Since graduating from Algonquin College’s animation program and joining Mercury Filmworks as a junior animator, Sara Connelly had been dying to be put on Hilda’s animation team.
“When I first got to see a preview of Hilda, I thought I was going to lose my mind,” Connelly said. “It’s beautiful, the storytelling is so wonderful, the animation is really good and it has a really unique style.”
The animated show’s story follows a young girl named Hilda and her new life in the sheltered fictional city of Trolberg. For her entire life, she had been living alone with her mother in the woods filled with mythical creatures. Episode by episode, the viewer watches the conflict that arises from the change in environment and the character development Hilda goes through.
Connelly’s hopes for involvement in the series came when she was assigned as an animation supervisor for the production of the show’s third and final season.
She isn’t the only one who fell in love with Hilda as a consumer. After all, it’s Netflix’s second highest-rated original animated series on IMDb as of Oct. 10.
Hilda’s first two seasons have also earned it 11 awards and eight other nominations, including Annie awards and Daytime Emmy awards.
Connelly also isn’t a lone Algonquin College alumna inside Hilda’s production studio, Mercury Filmworks. In fact, Algonquin College alumni make up a majority of the people behind both this show’s animation team and the animation department at Mercury Filmworks as a whole.
When the animation industry was booming in the late 2010s, over half of the 150 to 175 animators at Mercury Filmworks were Algonquin College animation program graduates, according to Weldon Poapst, a talent recruiter at Mercury Filmworks and a professor at Algonquin College.
The ratio in Hilda’s production team was even greater. Connelly said that around 80 to 90 per cent of the team she led had graduated from the college’s animation program.
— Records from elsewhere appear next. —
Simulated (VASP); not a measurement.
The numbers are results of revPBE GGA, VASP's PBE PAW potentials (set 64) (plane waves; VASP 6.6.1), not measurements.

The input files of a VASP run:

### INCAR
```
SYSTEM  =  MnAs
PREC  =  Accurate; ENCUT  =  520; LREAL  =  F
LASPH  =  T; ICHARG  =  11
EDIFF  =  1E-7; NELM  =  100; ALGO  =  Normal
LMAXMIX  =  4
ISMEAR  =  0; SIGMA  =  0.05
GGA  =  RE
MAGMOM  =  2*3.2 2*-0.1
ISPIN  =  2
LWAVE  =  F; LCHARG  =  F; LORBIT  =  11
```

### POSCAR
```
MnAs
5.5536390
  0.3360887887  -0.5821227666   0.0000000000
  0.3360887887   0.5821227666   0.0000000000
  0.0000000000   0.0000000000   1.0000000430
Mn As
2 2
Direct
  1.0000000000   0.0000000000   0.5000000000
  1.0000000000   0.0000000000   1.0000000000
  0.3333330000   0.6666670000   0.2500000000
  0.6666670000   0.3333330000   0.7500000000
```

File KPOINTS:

Jason Kelly, another animation supervisor and Algonquin College animation program graduate, also led a team made up of mostly Algonquin College graduates.
The high ratio of Algonquin College animation graduates in the company is, in part, thanks to the decade-long relationship between the college and Mercury Filmworks.
The college is included with other animation programs in Ontario in an internship program. It was established to get animation students more experience in the field. Students in the internship program are also paid a wage as they contribute to professional projects.
Mercury Filmworks gives out an award of excellence to a third-year student they feel has the most promise every year.
“Mercury Filmworks will continue to support Algonquin College’s animation program in the coming future,” said Weldon Poapst. “Our outreach is very community-based and we want to help out new talents as much as we can.”
Hilda’s third and final season releases on Netflix on Dec. 7. The show has grown close to many members of its production team since its inception.
“I feel like the best way I can describe Hilda is that it was like the studio’s baby,” said Rachel Scott, a layout artist at Mercury Filmworks and graduate of Algonquin College’s animation program. “There was so much excitement around working on Hilda. The style of the show is so fun and the characters are just so lovable, for example.”
The animation team at Mercury Filmworks has been working on many other projects on top of Hilda. One is a new installment in the animated short series Don’t Walk Home Alone After Dark on YouTube, releasing on Oct. 13.
Mercury Filmworks’ other projects have included Molly McGee, Kid Cosmic and The Wonderful World of Mickey Mouse.